The walls at Instituto Cervantes’ gallery now house 64 letters, framed carefully. That’s because they house the dreams, ambitions, fears, challenges, similarities and differences of teenage girls, from the UK, Mexico, Abu Dhabi, Australia, China and India, serving as a gateway to their deepest thoughts. From Abu Dhabi, a girl writes: “At the age of 14, I learnt that I cannot be intelligent with my eyes glued shut with mascara, I cannot stand for my rights in heeled shoes, or speak with lungs choked with perfume. At the age of 6, my cousin gets a doctor’s jacket for Christmas. When I ask to wear it, my aunt says if I would rather be his assistant or wife. I wonder how many jobs only boys can do.”

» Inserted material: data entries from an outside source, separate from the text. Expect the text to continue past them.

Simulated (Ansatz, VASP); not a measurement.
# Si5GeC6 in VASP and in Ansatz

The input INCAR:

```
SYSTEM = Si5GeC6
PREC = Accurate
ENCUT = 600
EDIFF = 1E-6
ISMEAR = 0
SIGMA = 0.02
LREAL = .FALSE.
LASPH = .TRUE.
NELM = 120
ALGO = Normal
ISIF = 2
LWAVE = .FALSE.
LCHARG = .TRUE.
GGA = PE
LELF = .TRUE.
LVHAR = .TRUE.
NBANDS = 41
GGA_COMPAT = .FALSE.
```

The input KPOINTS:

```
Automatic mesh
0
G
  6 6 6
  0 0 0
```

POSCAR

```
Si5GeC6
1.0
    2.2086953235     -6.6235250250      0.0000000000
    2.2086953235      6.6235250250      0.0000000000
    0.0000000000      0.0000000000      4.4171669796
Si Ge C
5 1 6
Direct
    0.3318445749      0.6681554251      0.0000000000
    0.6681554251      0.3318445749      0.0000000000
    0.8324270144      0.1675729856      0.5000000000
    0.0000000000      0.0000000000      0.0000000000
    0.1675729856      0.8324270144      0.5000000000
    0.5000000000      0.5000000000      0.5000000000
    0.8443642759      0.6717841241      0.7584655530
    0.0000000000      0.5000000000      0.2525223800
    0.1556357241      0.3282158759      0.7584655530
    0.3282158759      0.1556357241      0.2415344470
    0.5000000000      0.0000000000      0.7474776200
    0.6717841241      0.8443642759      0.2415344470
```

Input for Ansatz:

Organised by Delhi-based non-profit Creative Services Support Group (CSSG) that has collected 250 open letters from girls aged between 15 and 19 since November, these are part of the exhibition “And Still I Rise”. The title derives its name from Maya Angelou’s collection of poems by the same name. Closer home, a poem by Saumya Bhatia, a class X student of DPS Rohini in the Capital, says: “Why should I choose Miss or Mrs, when there is just Mr, why is he the man of the house while I take care of the house? Why is it that he drinks and is accepted by the family, while when I do, I am rejected for not having shame? Why do I leave my parents for a house where I’m beaten and tortured?”
Anand Kapoor, founder of CSSG and curator of the show, says, “The exhibition is part of workshops held with 220 children in the city, to educate boys and girls about gender. After hearing about us, schools from abroad volunteered as well. The issues faced by women are the same globally, although it has a stronger tone in India, which was triggered after India’s Daughter garnered mass attention. It is interesting to see how a girl in China feels the same about gender discrimination as does a girl from Delhi.”
To complement the written words of the girls, 16 contemporary artists reinforce their power through paintings and installations. Using the shape of a foetus as their canvas, brothers Manil-Rohit depict how women are caught in a circus created by men, through The Rigged Lottery. They say, “The rulers of this game are men and it shows how they manipulate a male-dominated society. The sewing machine on the canvas is a metaphor for how women are viewed, sitting at home and tailoring clothes. There are also tiny television icons that show how the media manipulates our psychology and puts pressure on women to look pretty.”
German artist Katharina Poggendorf-Kakar urges girls to break free from barriers, through her installation Spirit (And Still I Rise). In a glass jar is a trapped artificial pink butterfly. A slight tap on the copper lid makes the butterfly flit desperately, hinting at the situation women are in today.
The exhibition is at Instituto Cervantes, 48, Hanuman Road, Connaught Place till April 12.